A few months ago, I posted a recommendation of the
film director John Boorman's excellent memoir, Adventures of a Suburban Boy
(Faber and Faber, 2003), in which I considered the idea of one day offering a
loose commentary on Boorman's work using quotes from the man himself. This will be in lieu of an actual blog
'retrospective' - something I once deliberated - but nonetheless still intended
to add to the critical discussion of Boorman's work, which at present seems
non-existent. The 'series' will begin in
a few days with some quotes on the making of a film that Boorman himself has
largely rejected, but which for me ranks as one of the greatest British films
of the 1960s, Catch Us If You Can (1965).
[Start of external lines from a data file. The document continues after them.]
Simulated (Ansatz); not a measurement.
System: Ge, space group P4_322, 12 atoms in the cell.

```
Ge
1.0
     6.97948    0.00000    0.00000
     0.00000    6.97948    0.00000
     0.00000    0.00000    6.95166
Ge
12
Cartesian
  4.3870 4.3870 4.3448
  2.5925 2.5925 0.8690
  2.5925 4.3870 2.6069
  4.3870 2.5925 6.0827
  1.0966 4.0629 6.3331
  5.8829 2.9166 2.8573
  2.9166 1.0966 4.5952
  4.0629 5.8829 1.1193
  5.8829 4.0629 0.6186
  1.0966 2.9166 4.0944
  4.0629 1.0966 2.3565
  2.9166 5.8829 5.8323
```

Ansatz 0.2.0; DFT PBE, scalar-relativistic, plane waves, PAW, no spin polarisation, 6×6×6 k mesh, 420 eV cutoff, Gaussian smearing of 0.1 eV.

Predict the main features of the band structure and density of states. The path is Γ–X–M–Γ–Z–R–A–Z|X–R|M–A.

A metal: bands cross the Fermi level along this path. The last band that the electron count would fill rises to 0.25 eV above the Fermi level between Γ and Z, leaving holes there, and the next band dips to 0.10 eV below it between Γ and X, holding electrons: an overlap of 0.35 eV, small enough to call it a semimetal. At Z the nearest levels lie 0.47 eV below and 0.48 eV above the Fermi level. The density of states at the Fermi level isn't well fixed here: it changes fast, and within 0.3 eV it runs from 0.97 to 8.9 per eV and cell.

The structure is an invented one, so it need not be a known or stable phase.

Earlier this year, I referred to the film as "a
'road movie', but a road movie punctuated by Boorman's typically surreal
lyricism", before further defining it as "a formless narrative full
of car chases and fancy dress sequences, underscored by an aching loneliness
and an atmosphere of cold, wintery despair." It was a film sold as a pop-musical, post-A
Hard Day's Night (1964), but is really punctuated by "a feeling of intense
sadness; where the spirit of youthful rebellion is already being sold as a pop
commodity, and where the characters try to escape into a mythical landscape of
rural, post-industrial decay."
John Boorman directing Barbara Ferris, Catch Us If You
Can (1965):
Boorman, for me, is one of the great British
filmmakers. A fascinating eccentric
committed to maintaining that "lost grace in the film-making process,
where the material things of the world – money, buildings, sets, plastic,
metal, people – disappear into a camera and become nothing but light and shadow
flickering on a wall." While
Boorman is primarily acclaimed for films like Point Blank (1967), Deliverance (1972)
and to a lesser extent Hope and Glory (1987), the full breadth of his vision
can be found in films like Catch Us If You Can, Leo the Last (1970), Zardoz
(1974), Exorcist II: The Heretic (1977), Excalibur (1981), The Emerald Forest
(1985), The General (1998) and The Tiger's Tail (2006); the majority of which
are still awaiting their critical reappraisal.